Derivative of a function involving diagonal matrix

Question

Let $A$ be a $n\times n$ matrix, $\text{diag}(x)$ is the diagonal matrix with $x$ on the diagonal. How can I find $dF(x)$ for $F(x) = \text{diag}(x)Ax$?

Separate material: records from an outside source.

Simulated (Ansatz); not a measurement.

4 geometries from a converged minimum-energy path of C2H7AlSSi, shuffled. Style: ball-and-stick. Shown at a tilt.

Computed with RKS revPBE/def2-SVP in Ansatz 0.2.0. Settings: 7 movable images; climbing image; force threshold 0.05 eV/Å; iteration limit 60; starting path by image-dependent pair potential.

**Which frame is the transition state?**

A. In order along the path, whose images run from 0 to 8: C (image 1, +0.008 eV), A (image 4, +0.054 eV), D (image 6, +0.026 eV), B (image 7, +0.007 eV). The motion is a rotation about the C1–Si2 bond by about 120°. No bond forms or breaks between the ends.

Thank you very much in advance!

Answer 1

If you use the Hadamard (aka elementwise) product, then you can get rid of the diag operation, which will make it easier to find the differential and jacobian of the function. $$\eqalign{ f &= x\circ(Ax) \cr\cr df &= (Ax)\circ dx + x\circ(A\,dx) \cr &= \operatorname{diag}(Ax)\,dx + (x1^T\circ A)\,dx \cr &= \big(\operatorname{diag}(Ax) + A\circ x1^T\big)\,dx \cr\cr \frac{\partial f}{\partial x} &= \operatorname{diag}(Ax) + A\circ x1^T \cr \cr}$$ In several steps, the commutivity of the hadamard product was used, i.e. $$\eqalign{ x\circ y & = y\circ x \cr &= \operatorname{diag}(x)\,y \cr &= \operatorname{diag}(y)\,x \cr }$$

Answer 2

I assume that $x = (x_1, \dots, x_n)^T \in \mathbb{R}^n$ is a column vector so $F \colon \mathbb{R}^n \rightarrow \mathbb{R}^n$. The differential $dF(x)$ must satisfy

$$ \lim_{h \to 0} \frac{F(x + h) - F(x) - dF(x)h}{\| h\|} = 0. $$

We have

$$ F(x + h) - F(x) = \operatorname{diag}(x + h)A(x + h) - \operatorname{diag}(x)Ax = \\ (\operatorname{diag}(x) + \operatorname{diag}(h))(Ax + Ah) - \operatorname{diag}(x)Ax = \\ \operatorname{diag}(x)Ah + \operatorname{diag}(h)Ax + \operatorname{diag}(h)Ah.$$

The term $\operatorname{diag}(h)Ah$ is quadratic in $h$ so we can guess that $dF(x)h = \operatorname{diag}(x)Ah + \operatorname{diag}(h)Ax$ and prove it:

$$ \frac{\| F(x+h) - F(x) - \operatorname{diag}(x)Ah + \operatorname{diag}(h)Ax \|}{\| h \|} = \frac{\| \operatorname{diag}(h)Ah \|}{\| h \|} \leq \frac{ \| \operatorname{diag}(h) \| \| A \| \| h \|}{\| h \|} = \\ \| \operatorname{diag}(h) \| \| A \| \xrightarrow[h \to 0]{} 0.$$